King's Bounty II Review (Mighty Chocolate)
Very basic and low budget game in any department, built around turn-base combat.
1. Graphic, model quality, movement animation.
Inside the combat - perfectly acceptable.
Outside the combat (roaming, cutscenes) - looks like PS3 console game that is upscaled to your monitor resolution. It feels adequate for 2010, but not for 2021. Will it be riding the horse or traversing rugged terrain (actually you cannot even jump off the small cliff) - you feel locked inside CCC title compared even to early Assasin's Creed or RDR2.
2. Gameplay.
- Unbalanced at best. I've chosen wizard, medium difficulty and 30% of the encounters my enemy was 'slightly weaker'. Other 70% were 'equal strength', 'very strong' and 'deadly'.
- To manage your gold balance any of your stacks should't die in the battle. Cause even when 1 unit from the stack survived, you can heal the stack - this is much cheaper than hiring the same stack from scratch.
- That is the main gameplay problem cause your goal will be not only winning but surviving all your stacks. At least for majority of fights. But before the very endgame (when you get access to powerful resurrect spell or skill, teleport spell etc) all stacks survival is the matter of random and not your skills. Will the enemy NPCs prefer to target your single stack? Then you lose it. Reload, change initial positions. Vow, every stack survived.
- Game designer had no idea what certain canonical elements are for. It was like:
Boss: The game should have obelisks that give you experience
Designer: Done. I've inserted several on the map, each give you whooping 5% of experience necessary to reach the next level. How generous I am!
- There is a problem with unit tiers 2-5: higher tier unit stack will often have *less total health* and *less total damage*. Originally (in that kind of games) that was ruled by attack/defence parameter: higher tier units has higher attack/defence, so their damage against low tier units was multiplied, and damage of low tier units against them was reduced.
In the game there is no 'attack' parameter. There is physical/magical damage reduction, however I don't see consistent growth connected to tiers. Anyway 25-30% for tier 5(maximum tier) units doesn't seem strong enough. Devs had to introduce 'fear' spell that have to prevent lower tier units attack higher tier units. That spell is definitely anti-player cause NPC have no problem populating his stacks with same unit type (the player cannot).
- 80% of the fights are barred by quests. You end questing, running back and forward etc. instead of fighting. Really annoying.
- There are no random enemies. All fights are scripted. The enemy will never respawn once defeated. So you cannot farm exp, mana or gold even when you need to. Not an open world but a railroad.
- There is absolutely hilarious feature that wizard not only cannot hire maximum army, he cannot learn some spells as well due to unjustified 'arcane knowledge' requirement and poor mana management. Devs were so greedy for providing mana that even after doing each and every side quest I did't have enough mana to learn every spell and upgrade it to maximum.

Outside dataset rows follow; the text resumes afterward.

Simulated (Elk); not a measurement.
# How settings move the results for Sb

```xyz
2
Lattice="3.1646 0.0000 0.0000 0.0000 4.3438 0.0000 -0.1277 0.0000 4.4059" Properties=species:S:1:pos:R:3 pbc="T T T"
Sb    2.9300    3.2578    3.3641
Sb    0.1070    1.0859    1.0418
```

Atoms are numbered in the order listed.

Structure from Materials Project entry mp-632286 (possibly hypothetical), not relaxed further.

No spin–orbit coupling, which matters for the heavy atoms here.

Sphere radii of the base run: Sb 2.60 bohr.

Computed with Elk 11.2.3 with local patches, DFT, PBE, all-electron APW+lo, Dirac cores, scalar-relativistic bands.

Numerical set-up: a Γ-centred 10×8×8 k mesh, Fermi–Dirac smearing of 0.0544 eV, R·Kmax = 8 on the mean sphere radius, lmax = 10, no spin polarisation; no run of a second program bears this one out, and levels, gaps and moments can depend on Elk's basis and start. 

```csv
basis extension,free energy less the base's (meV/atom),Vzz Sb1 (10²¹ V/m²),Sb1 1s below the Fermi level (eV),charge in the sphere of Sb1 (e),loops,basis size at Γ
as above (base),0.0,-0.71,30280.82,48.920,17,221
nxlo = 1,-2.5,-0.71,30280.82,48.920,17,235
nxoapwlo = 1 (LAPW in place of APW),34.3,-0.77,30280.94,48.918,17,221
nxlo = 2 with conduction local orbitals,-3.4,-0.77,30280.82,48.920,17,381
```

- NPC heroes sometimes have an impossible stat progression (like enormous arcane knowledge, spell power and warfare). Some use spells you don't have access to (mind control). This spells cannot be dispelled by Dispel spell, and cannot be protected from by using Statis spell. Contrary the corresponding spell descriptions (dispel should remove ALL negative effects from friendly unit).
3. Open world. Very primitive and repetitive. Not much to explore. No random encounters. There is a single map of medium size where you will spend 90% of the time. NPC are reproducing the single dialogue all the time you approach them. When you teleport to the same place 10th time you hear the same dialogue 10th time, it is like a broken record.
4. Scenario. Very straightforward. It tries to fake player with some choices, but there is no more variety then in railroad van that you board with ticket in hand.